China has carried out its first transfer of armoured vehicles to the United Wa State Army (UWSA), in what may be a bid by Beijing to use the powerful group as a source of leverage in Burma as the government there develops stronger ties with the US.
The transfer of Chinese-made PTL02 Wheeled Tank Destroyers is believed to have taken place in the middle of last year, according to Janes Intelligence Review. The author of the report, Thailand-based intelligence analyst Anthony Davis, says that the delivery marks “a significant escalation in the equipment supply to the UWSA” from China.

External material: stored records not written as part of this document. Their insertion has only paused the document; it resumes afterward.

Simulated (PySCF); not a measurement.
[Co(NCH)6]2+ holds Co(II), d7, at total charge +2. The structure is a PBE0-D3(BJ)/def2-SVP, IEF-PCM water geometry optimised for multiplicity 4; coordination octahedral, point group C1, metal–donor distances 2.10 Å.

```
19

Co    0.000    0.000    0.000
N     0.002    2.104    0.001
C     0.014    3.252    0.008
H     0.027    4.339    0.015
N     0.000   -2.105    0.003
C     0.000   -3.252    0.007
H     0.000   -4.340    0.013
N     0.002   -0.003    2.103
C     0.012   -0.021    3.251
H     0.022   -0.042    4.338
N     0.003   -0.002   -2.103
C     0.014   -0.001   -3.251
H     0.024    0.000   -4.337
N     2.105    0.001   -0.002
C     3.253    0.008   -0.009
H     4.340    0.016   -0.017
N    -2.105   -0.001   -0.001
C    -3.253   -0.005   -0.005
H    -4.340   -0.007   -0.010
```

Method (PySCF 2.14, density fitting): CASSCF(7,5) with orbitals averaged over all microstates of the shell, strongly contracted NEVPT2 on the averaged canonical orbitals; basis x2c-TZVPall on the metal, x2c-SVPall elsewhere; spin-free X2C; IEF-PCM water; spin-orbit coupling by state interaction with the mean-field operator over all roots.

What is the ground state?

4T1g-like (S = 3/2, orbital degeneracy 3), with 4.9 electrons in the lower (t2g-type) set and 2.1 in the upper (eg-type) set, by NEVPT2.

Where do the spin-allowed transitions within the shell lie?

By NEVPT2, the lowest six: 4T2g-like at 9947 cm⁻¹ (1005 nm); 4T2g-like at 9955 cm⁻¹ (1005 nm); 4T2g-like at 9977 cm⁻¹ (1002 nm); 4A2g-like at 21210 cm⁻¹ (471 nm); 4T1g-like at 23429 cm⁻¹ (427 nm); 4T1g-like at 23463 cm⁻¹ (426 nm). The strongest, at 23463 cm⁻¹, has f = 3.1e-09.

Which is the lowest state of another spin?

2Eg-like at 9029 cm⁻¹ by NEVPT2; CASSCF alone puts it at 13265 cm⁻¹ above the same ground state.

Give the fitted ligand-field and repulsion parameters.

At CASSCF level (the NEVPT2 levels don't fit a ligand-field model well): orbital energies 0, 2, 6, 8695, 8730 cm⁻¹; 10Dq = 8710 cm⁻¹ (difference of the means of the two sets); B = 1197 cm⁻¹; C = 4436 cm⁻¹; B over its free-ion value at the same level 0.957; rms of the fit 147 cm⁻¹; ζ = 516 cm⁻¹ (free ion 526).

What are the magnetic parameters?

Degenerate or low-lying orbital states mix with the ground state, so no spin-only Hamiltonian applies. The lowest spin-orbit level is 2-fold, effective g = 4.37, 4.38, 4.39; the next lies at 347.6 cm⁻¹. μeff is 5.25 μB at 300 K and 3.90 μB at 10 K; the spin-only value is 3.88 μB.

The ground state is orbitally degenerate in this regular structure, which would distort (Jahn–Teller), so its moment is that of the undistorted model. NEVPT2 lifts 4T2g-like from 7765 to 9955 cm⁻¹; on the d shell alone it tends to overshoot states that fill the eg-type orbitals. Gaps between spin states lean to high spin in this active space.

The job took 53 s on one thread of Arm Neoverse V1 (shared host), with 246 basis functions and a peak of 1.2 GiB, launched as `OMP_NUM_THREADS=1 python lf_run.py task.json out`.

The information was passed on from several well-informed sources close to the Wa, which at 30,000 troops is Burma’s largest and best-equipped ethnic army. They control several pockets of territory in Shan state, with the majority of their forces based along the border with China.
The resupply effort “has been unprecedented both in the quantity of munitions and the type of systems delivered, and is highly likely to have stemmed from a high-level decision made in Beijing,” the report says. The timing of the transfer of the armoured vehicles, which was reportedly accompanied by Chinese-made man-portable air-defense systems (MANPADS), is likely closely connected to recent political developments in Burma.
“The Chinese are clearly concerned over rapid US diplomatic and military overtures to the Burmese government,” Davis told DVB. “By facilitating the reinforcement of the Wa they’re sending a very clear message to the Tatmadaw [Burmese army] that there are limits to their patience.”
Relations between Burma and its longtime ally and patriarch soured in late 2011 when Naypyidaw cancelled the $US3.6 billion Myitsone dam project largely financed by Beijing. The decision was thought to have stemmed from a growing frustration within Burmese political and military circles about the country’s reliance on China.
“[China is] not prepared to put up with a whole string of Myitsone dam situations that could result in the cancellation of major projects and a loss of years of investments,” said Davis. “The markers they’re using [to signal this] are very clear and subtle: they’re not supplying a group that is at war with the government, but are supporting a deterrent – the Wa are in an umbilical relationship with China, and supporting the Wa effectively reinforces the status quo and stability along the border.”
The same cannot be said for China’s more mercurial relationship with the Kachin Independence Army (KIA) in northern Burma, which remains locked in a fierce battle with the government. The KIA’s headquarters in Laiza sit directly on the border with China, and on several occasions in the past month, shells fired at Laiza have landed on Chinese soil.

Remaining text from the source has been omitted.